Think Differently

So picture this – you just graduated college, got that expensive piece of paper, went on the interviews and got the big job.  After about a month of working you decided it’s time to move out of the ‘rents house and get your own place.  You have more money in your bank account than you’ve ever had before.  As you look for that fancy first real apartment (we all know living in college apartments isn’t real for most of us), you also jump onto other not so minor purchases – full bedroom set, dresser draws, couch, new TV, the list goes on – but the paychecks keep coming.  Every other Friday makes that ridiculous new morning commute worth it.

Two months of work have passed and by this time you have made more money in the last two months than you have your entire life previously!  Wait…what?  Where has all the money gone?  A couple purchases here and there – how has this happened?  Forgot to mention – you got that new Nissan Altima that you’ve always wanted.  And to think the car payment came included.  Just another monthly expense to tack onto the rest.

Two months into real life and you are starting to the feel the burn and churn of real life.  Not to mention the clock has begun for that day six months after graduation.  You know – the day student loan payments start to come due.  Just another monthly expense to tack on the rest of them, you suppose.

Three months have passed since you’ve started.  You head back to campus for the weekend.  $150 in gas, food, and alcohol, ouch.  Fun times and the weekend just makes you miss college.  You tell your friends that they have no idea what “real life” is like.  They don’t know what it’s like to pay bills.  Still getting paid every other Friday, but where the hell is the money going?  It keeps fucking disappearing.

Pause.  If you think I am making this stuff up, these are my friends.  These are the people that I walked by anonymously everyday on campus last Spring; this is the future of debt-riddled America.  Their older counterparts fell down the slippery typical slope of debt and throwing money into random places and they will too.

And to think all of it can be changed with three simple words.  Make a plan.  Fix the problem.  Track your expenses.  Think differently.

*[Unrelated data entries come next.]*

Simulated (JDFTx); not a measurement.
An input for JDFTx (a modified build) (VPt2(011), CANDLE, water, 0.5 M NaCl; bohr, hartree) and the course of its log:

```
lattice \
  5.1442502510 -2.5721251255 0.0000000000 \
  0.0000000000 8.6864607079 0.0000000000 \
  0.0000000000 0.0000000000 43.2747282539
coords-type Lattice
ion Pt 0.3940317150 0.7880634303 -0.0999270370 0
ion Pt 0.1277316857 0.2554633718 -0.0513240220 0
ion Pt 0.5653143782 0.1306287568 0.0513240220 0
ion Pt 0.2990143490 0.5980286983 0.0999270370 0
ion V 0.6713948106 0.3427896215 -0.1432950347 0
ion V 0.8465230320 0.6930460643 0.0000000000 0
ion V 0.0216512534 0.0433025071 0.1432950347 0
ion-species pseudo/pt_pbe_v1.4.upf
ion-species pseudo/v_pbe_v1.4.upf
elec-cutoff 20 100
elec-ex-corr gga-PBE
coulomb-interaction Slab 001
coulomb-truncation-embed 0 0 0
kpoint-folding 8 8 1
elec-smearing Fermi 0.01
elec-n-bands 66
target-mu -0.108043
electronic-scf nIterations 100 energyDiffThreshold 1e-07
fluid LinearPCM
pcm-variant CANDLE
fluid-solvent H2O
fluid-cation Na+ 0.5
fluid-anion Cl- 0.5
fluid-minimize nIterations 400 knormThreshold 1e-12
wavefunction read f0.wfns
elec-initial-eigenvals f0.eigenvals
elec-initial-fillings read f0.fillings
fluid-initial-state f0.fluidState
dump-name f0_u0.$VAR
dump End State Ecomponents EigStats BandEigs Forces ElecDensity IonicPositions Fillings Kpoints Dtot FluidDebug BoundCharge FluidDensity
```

You have to buy in to doing it and if you don’t you might as well click the back button and disappear forever and not come back.  Go try to find a magic way to getting more money.  Let me know how that works out for you too.  If you buy in and you’re serious, don’t just stand there.  Take the action.  Right now!

With that I will leave you all with my burning question for today: What advice do you have for the new college graduate that has a household income of $45,000?